Construction workers who are extending a subway line in Los Angeles’s west side have uncovered fossils from 10,000 years ago.

Since work on the extension began in 2014, fossilized remains have routinely turned up from creatures that roamed the grasslands and forests that covered the region during the last Ice Age.

The skull of a mammoth, a partial rabbit jaw, a mastodon tooth, a camel foreleg, bison vertebrae, and a tooth and ankle bone from a horse have all been discovered so far.

Ashley Leger, a palaeontologist, has been contracted by Los Angeles transportation officials to look at the site and said there is ample opportunity to get a “big find”.

“They’re making sure that they’re recovering every single fossil that could possibly show up,” Dr Leger said about her team of monitors.

“They call me anytime things are large and we need to lead an excavation.”

The biggest find so far came after 15 hours of excavation, when the team uncovered the skull of a juvenile mammoth.

“It’s an absolute dream come true for me. It’s the one fossil you always want to find in your career,” Dr Leger said.

A worker on site of the Metro Purple Line extension in Los Angeles (AP)
A worker on site of the Metro Purple Line extension in Los Angeles (AP)

The skull has been moved to the La Brea Tar Pits and Museum and Dr Emily Lindsey, the assistant curator of the museum, called it a “pretty remarkable find”.

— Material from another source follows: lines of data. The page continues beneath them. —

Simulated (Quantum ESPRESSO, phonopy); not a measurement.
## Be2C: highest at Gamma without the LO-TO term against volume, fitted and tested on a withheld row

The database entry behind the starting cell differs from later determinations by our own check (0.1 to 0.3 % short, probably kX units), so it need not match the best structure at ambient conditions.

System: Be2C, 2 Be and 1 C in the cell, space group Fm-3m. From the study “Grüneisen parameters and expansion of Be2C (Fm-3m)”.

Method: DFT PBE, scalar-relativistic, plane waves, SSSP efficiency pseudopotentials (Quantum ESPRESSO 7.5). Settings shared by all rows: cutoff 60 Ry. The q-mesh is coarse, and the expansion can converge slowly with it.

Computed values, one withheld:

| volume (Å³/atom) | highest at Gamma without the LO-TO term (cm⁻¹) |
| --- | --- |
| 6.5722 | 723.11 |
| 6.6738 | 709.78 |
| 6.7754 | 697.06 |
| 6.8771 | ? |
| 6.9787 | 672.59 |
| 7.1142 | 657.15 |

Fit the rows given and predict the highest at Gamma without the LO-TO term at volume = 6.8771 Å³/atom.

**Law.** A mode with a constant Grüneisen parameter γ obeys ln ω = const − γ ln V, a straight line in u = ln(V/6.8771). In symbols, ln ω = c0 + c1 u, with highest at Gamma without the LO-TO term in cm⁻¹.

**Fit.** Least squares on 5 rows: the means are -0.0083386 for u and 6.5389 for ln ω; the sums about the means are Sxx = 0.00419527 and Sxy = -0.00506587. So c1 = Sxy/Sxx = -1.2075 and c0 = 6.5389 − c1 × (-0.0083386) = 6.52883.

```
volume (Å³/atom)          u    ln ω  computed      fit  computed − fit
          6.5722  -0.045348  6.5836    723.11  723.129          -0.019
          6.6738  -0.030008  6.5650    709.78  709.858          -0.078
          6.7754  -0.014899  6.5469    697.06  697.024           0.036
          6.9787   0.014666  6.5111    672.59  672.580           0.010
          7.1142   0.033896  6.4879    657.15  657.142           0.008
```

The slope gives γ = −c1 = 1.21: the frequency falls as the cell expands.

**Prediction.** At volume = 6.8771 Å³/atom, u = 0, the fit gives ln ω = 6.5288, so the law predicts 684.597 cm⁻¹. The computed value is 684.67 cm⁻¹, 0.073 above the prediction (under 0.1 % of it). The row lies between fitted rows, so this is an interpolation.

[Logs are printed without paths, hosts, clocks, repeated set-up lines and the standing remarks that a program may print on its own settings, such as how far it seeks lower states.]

It is the size of a chair and is especially rare because both tusks remain attached. The skull is being studied and is available for public viewing inside the museum’s glass-walled Fossil Lab.

California’s stringent environmental laws require scientists to be on hand at certain construction sites.

Palaeontologists have staffed all LA subway digs beginning in the 1990s, when work started on the city’s inaugural line, said Dave Sotero, spokesman for the Los Angeles County Metropolitan Transportation Authority.

“Our crews try to be as mindful as possible to help them do their jobs. We get out of their way,” Mr Sotero added.